The rest of the books on this list are purpose built guides to literary theory – but I thought I’d open things up with a glossary! Want super sharp summaries of concepts and movements to wrap your head around things quickly? Glossaries provide the most condensed form of summary possible – the art of the glossary is the art of brevity. Perfect for avoiding waffle. Check out “A Glossary of Literary Terms” by M.H. Abrams.
Literary Theory: A Very Short Introduction
This very short book often appears on high school reading lists, and is also a great option for the time poor budding literary theorist! Budding … that word should probably be retired. This book does exactly what it says on the tin. You know what though, with a title like this you’re probably nearly as well served with a quick wikipedia search. Still, if you want a little more authority behind your research check this one out by Jonathan Culler!

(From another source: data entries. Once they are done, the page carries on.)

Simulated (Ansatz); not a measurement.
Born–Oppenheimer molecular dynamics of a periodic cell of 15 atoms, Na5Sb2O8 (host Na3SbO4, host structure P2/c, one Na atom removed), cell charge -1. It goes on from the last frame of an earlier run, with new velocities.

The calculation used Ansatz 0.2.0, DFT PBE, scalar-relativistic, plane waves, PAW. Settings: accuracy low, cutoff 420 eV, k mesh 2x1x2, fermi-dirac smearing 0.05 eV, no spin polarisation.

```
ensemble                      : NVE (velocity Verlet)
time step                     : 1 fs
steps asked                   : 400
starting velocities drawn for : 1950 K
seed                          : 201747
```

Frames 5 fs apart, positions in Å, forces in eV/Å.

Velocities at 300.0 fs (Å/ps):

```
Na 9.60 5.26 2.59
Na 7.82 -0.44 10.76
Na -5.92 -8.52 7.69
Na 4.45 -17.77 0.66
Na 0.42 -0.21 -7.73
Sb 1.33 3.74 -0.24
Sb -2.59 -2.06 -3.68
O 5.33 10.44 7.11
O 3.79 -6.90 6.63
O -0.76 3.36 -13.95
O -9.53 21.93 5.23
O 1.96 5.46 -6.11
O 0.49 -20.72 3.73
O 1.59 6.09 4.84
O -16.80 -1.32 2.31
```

Sure, why not? Students were once advised not to depend on things that appear online because they have no … validity. But actually wikipedia is a very reliable source these days and a wonderful place to start. If you’re working on a piece of serious literary criticism or something that is being assessed by an institution, definitely only use wiki as a point of departure. Verify all facts elsewhere, but dive in here for hours of free entertainment courtesy of Jimmy Wales.
Living Online Handbooks
Check out this living online handbook of Narratology: https://www.lhn.uni-hamburg.de/contents.html There are authoritative sources that are available online, which are often updated more frequently than print books, or even e-books. This site is called ‘living’ because it is updated on the reg, and encourages commentary from its users, which may influence its contents. Not all online sources are unquotable! Check the credentials of the authors!
Ultimately, the most authoritative sources, and the ones you want to be quoting from to nab your HD, or land your review in a reputable newspaper, are the old school textbooks like Terry Eagleton’s “Literary Theory: an introduction”. This text rocked the literary world with Eagleton’s trademark wit and cynicism, and charted the growth of the literary theory in the academy, and the challenges it has faced. Other excellent textbooks include titles like “The Norton Anthology of Literary Criticism”. It’s a weighty monsters, but there’s a thirty page intro that gives a concise overview of things!